A virtual Moot

Various communities on the Internet tend to build up their own vocabulary, and perhaps it was inevitable that when groups of users of the Moodle virtual learning environment got together, these gatherings would be referred to as Moodle Moots.  Much as I’m typing this while sitting at a desk in London, I’m also attending on such gathering right now – but it’s a gathering with a difference, because it’s known as an iMoot and takes place entirely on the Internet.

The international nature of it raises some unusual issues, which the incredibly hard-working technical people in Australia, who are behind this, making it work.  I’ve just attended a really interesting session on creating presence in online courses: it’s mid-afternoon for me but the presenter, Stephan Schmidt (who is from Germany but has lived in Australia for 20 years) was in Adelaide and mentioned that it was late evening for him.  Knowing that Stephan’s went to Australia to work as a chef, it’s slightly unnerving to listen to another speaker in the following session talking about a cookbook – but it turns out he’s using the word in the sense favoured by software development people as a tool to help create online material rapidly.

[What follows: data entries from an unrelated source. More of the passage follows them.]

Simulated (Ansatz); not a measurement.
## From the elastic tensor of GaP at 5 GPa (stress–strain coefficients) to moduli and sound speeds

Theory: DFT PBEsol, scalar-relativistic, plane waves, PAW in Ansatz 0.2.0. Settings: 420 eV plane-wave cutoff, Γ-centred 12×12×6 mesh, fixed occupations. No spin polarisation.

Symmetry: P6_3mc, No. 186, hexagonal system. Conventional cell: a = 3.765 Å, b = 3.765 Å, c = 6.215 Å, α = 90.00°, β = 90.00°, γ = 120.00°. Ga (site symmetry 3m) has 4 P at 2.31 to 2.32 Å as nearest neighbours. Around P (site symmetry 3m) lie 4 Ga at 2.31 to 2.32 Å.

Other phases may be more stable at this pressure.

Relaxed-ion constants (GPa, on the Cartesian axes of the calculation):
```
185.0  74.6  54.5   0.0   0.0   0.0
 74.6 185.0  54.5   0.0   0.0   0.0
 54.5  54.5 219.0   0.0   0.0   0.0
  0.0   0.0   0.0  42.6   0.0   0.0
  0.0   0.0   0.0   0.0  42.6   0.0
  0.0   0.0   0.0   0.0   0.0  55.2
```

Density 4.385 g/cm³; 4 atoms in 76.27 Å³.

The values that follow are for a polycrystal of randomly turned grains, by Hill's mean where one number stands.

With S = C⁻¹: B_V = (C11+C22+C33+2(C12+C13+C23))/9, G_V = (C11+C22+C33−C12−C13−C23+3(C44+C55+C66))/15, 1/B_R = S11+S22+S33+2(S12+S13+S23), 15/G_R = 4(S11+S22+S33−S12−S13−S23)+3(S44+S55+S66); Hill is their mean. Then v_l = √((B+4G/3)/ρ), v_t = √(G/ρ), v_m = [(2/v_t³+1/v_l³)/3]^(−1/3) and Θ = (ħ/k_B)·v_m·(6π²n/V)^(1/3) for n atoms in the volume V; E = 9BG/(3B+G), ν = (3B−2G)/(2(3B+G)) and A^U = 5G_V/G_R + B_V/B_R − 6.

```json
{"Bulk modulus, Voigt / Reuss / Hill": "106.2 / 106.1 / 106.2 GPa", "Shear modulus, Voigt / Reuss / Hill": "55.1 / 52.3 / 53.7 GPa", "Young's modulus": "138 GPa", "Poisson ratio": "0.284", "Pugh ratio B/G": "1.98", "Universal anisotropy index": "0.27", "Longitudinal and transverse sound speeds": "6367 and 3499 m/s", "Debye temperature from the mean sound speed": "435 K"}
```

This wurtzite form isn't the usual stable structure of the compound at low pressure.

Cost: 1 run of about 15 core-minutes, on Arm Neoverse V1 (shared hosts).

iMoot action takes place more-or-less 24 hours a day, but the setup is clever enough that when you log in you can see a timetable with dates and times which are correct for your own time zone.  My family have pointed out that there’s something vaguely druidic about my disappearing onto the computer late at night to attend part of an occasion referred to as a moot.  In fact the feel is not that different from the experience of attending a conference that’s based in one’s home town – you go to conference talks on occasions but return to everyday life in between.

And like the best conferences, it has given me a lot to think about – particularly in understanding my own use of Moodle and the potential for combining it with other tools on the Internet.